If you'd like `O(1)` lookup per query, the hash table of naturals less than or equal `10^12` that are powers of other naturals will not be much larger than 2,000,000 elements; create it by iterating on the bases from 1 to 1,000,000, incrementing the value of seen keys; roots `1,000,000...10,001` need only be squared; roots `10,000...1,001` need only be cubed; after that, as has been mentioned, there can be at most 40 operations at the smallest root.

Each value in the table will represent the number of base/power configurations (e.g., `512 -> 2`, corresponding to `2^9` and `8^3`).

First off, your algorithm is not `O(sqrt(N))`, as you are ignoring the number of times you divide by each of the checked numbers. If the number being checked is `k`, the number of divisions before the result is obtained (by the method described above) is `O(log(k))`. Hence the complexity becomes `N/2 + (log(2) + log(3) + ... + log(sqrt(N)) = O(log(N) * sqrt(N))`.

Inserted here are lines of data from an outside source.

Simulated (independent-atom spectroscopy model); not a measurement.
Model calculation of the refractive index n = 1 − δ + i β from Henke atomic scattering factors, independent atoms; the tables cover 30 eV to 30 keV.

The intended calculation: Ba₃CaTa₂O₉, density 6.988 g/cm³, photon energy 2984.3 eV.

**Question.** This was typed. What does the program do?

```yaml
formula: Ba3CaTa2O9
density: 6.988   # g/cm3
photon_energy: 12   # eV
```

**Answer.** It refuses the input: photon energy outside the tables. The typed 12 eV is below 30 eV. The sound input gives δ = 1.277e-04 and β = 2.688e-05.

Now that we have got that out of the way, the algorithm may be improved. Observe that, by repeated division and you will get a `1` for a checked number `k` only when `k^t <= N < 2 * k^t` where `t=floor(log_k(N))`.

That is, when `k^t <= N < 2 * k^(t+1)`. Note the strict `<` on the right-side.

Now, to figure out `t`, you can use the Newton-Raphson method or the Taylor's series to get logarithms very quickly and a complexity measure is mentioned here. Let us call that `C(N)`. So the complexity will be `C(2) + C(3) + .... + C(sqrt(N))`. If you can ignore the cost of computing the `log`, you can get this to `O(sqrt(N))`.

For example, in the above case for N=8:

• `2^3 <= 8 < 2 * 2^3` : 1
• `floor(log_3(8)) = 1` and `8` does not satisfy `3^1 <= 8 < 2 * 3^1`: 0
• `floor(log_4(8)) = 1` and `8` does not satisfy `4^1 <= 8 < 2 * 4^1` : 0
• `4` extra coming in from numbers `5`, `6`, `7` and `8` as `8` `t=1` for these numbers.

Note that we did not need to check for `3` and `4`, but I have done so to illustrate the point. And you can verify that each of the numbers in `[N/2..N]` satisfies the above inequality and hence need to be added.

If you use this approach, we can eliminate the repeated divisions and get the complexity down to `O(sqrt(N))` if the complexity of computing logarithms can be assumed negligible.

Let's see since number can be upto `10^12` , what you can do is Create for number `2 to 10^6` , you can create and Array of `40` , so for each length check if the number can be expressed as `i^(len-1)+ y` where `i` is between 2 to 10^6 and len is between `1` to `40`.

So time complexity `O(40*Query)`